Wordsmithing returns with Bryan Garner . . . .

Today’s case: “You All,” “Y’All” and “You Guys”:

A humourous use of the contraction “y’all” occurred to someone in my faith community, in western Canada, several years ago. Over a cup of coffee, she recalled the “culture shock” of attending a conference in the U.S. South and being greeted (shortly after she arrived and after entering a local shop alone) with “Hi Y’all! How are y’all doing today?” This friend (whose was born, raised and educated in Scotland) instinctively looked beside and behind her, to see who else was being addressed! And of course, it was only her.

Etymologist Bryan Garner writes that many residents of the American South and Southwest, “even highly educated ones, use the uncontracted ‘you all’ as the plural form of ‘you.’”

He writes that the usage has developed out of convenience, since the pronoun “‘you’ alone can be either singular or plural — and therefore is sometimes ambiguous.”

He adds, however that “you all” is “less susceptible to raised eyebrows than ‘y’all,’” (which my Scottish friend received) and which is often thought to signal the speaker’s lower class origins (e.g. recall the language of the old television program, “The Beverly Hillbillies.”  I’ll look for “y’all” soon in the new “Corner Gas” movie, soon to be in theatres.)

Garner notes a further trend that there is “a noticeable tendency in [Southern U.S.] urban areas to replace [‘you all’] with ‘you guys,’ even if those addressed include females. One Texas writer calls ‘you guys’ a ‘horrid Yankee construction.’ Steve Blow, ‘What’s Up with Y’all?’ Dallas Morning News, 27 Sept. 2002, at A25.”

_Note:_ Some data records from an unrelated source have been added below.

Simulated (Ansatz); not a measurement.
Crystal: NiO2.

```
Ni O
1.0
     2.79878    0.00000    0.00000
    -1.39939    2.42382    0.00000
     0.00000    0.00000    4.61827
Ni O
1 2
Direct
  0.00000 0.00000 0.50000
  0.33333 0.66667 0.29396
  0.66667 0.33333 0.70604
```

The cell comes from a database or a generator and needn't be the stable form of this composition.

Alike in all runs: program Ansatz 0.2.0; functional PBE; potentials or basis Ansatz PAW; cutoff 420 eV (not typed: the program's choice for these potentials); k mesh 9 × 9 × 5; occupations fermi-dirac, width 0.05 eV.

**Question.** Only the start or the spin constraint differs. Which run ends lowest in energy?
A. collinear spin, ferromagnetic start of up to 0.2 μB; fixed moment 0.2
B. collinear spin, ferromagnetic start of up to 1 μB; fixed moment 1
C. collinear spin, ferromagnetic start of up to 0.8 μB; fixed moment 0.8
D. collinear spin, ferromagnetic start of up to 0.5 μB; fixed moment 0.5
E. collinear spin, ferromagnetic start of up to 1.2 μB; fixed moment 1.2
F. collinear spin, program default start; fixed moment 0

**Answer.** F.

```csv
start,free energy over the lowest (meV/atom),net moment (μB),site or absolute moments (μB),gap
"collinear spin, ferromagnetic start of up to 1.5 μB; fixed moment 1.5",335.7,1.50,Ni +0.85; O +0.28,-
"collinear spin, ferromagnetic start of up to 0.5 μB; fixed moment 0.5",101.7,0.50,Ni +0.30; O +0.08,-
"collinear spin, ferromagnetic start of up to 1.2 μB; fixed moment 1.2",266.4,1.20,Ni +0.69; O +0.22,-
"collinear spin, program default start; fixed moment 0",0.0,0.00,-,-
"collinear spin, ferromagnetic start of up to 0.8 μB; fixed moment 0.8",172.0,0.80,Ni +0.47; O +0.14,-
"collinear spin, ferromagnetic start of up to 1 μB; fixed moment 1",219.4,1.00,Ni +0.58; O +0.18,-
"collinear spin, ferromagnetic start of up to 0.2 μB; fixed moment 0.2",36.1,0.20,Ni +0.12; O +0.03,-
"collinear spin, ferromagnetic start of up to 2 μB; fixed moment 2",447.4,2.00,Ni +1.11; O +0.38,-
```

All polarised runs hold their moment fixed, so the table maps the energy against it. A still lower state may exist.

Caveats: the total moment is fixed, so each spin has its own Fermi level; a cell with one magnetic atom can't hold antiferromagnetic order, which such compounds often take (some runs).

Garner adds that “‘you guys’ . . . may have resulted from the great influx of a geographically diverse population” in large cities in the Southern U.S. “throughout the 1980s and 1990s, coupled with a growing sense among natives that ‘you all’ and ‘y’all’ signal provincialism.” ((c) Bryan Garner, “Usage Tip of the Day,” August 20, 2014)

Have you ever caught yourself using “you all,” “y’all,” or, more commonly on the Prairies, “you guys?” None of these constructions pass muster with the expectations of education and gentility that are associated with business writing. But such uses do occasionally appear, in social settings around us. And of course the likelihood of your adopting them increases if you visit a community where they are the linguistic norm. (Although my Scottish friend admittedly did not adopt the “y’all” in her time in the American South.)

Please share with me your linguistic anomalies and questions through the “Contact” page on my website (www.elizabethshih.com)

And I hope y’all have a good day!

2 Replies to “Wordsmithing returns with Bryan Garner . . . .”

  1. Not exactly true. I lived in the southern US for years and went to school there – absolutely everyone used “y’all” – there was no class distinction about it. If they look down on it today, it’s because too many “damn Yankees” (as we used to call them) have moved down there. I still say “y’all”. BTW, using “y’all” for only one person is not really correct in the South – it applies only to more than one person. Probably the person using it to the Scottish lady alone was using it as an affectation… Nobody normal would say that.

    1. Thanks for registering your disagreement, Christine. I haven’t spent sufficient time in the southern U.S., as you have, to challenge Bryan Garner’s analysis. But it certainly could be possible that my Scottish friend happened upon a local who was “playing up” to tourists, with “y’all.” The friend was there for a conference, but I regret that I don’t recall where she was (which city or state). If I can track her down to ask, I will. Thanks again for deepening the discussion.